回复: 回复: May "PostgreSQL server side GB18030 character set support" reconsidered?

Han Parker <parker.han@xxxxxxxxxxx> · Tue, 6 Oct 2020 03:13:06 +0000

发件人: Tatsuo Ishii <ishii@xxxxxxxxxxxx>

发送时间: 2020年10月6日 2:15

收件人: tgl@xxxxxxxxxxxxx <tgl@xxxxxxxxxxxxx>

抄送: parker.han@xxxxxxxxxxx <parker.han@xxxxxxxxxxx>; pgsql-general@xxxxxxxxxxxxxx <pgsql-general@xxxxxxxxxxxxxx>

主题: Re: 回复: May "PostgreSQL server side GB18030 character set support" reconsidered?

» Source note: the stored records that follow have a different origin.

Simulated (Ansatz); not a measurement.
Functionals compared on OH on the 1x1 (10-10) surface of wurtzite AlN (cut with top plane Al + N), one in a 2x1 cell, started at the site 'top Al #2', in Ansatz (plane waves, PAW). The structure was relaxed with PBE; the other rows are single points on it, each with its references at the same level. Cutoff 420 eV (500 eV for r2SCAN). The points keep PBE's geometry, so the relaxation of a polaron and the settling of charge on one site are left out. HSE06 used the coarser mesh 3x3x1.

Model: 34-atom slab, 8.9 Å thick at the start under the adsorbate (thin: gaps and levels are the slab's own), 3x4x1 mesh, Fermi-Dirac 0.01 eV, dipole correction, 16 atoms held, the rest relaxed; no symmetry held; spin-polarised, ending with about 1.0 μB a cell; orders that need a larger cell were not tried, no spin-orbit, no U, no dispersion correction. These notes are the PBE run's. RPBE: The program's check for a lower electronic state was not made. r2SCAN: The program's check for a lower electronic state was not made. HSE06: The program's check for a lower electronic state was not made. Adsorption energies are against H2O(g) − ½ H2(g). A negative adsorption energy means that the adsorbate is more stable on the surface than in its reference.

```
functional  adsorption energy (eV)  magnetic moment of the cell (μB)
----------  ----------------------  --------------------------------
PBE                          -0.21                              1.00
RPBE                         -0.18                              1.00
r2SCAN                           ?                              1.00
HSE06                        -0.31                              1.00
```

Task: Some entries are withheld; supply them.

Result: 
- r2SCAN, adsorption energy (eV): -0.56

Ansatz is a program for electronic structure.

> Hmm ... interesting idea, basically invent our own modified version

> of GB18030 (or SJIS?) for backend-internal storage.  But I'm not

> sure how to make it work without enlarging the string, which'd defeat

> the OP's argument.  It looks to me like the second-byte code space is

> already pretty full in both encodings.

>But as he already admitted, actually GB18030 is 4 byte encoding, rather
>than 2 bytes. So maybe we could find a way to map original GB18030 to
>ASCII-safe GB18030 using 4 bytes.>

>As for SJIS, no big demand for the encoding in Japan these days. So I
>think we can leave it as it is.>

>Best regards,
>--
>Tatsuo Ishii
>SRA OSS, Inc. Japan
>English: http://www.sraoss.co.jp/index_en.php
>Japanese:http://www.sraoss.co.jp

So the key lies in a ASCII-safe GB18030 simple mapping algorithm (Maybe named with abbreviation "GB18030as" of GB18030_ascii_safe?), which not break "ASCII-safe" while save lots of storage (The ANSI-safe
 GB2312 contains most frequently used 6763 characters).
In fact, it was GBK designed by Microsoft broke "ASCII-safe" in about 1995 with the popular
 of Win95. Later GB18030 inherited it because it had to compatible with GBK.

Thanks.
I will try to find whether any opinions regarding "a
 ASCII-safe GB18030 simple mapping algorithm" exist in GB18030 standard maintainers community.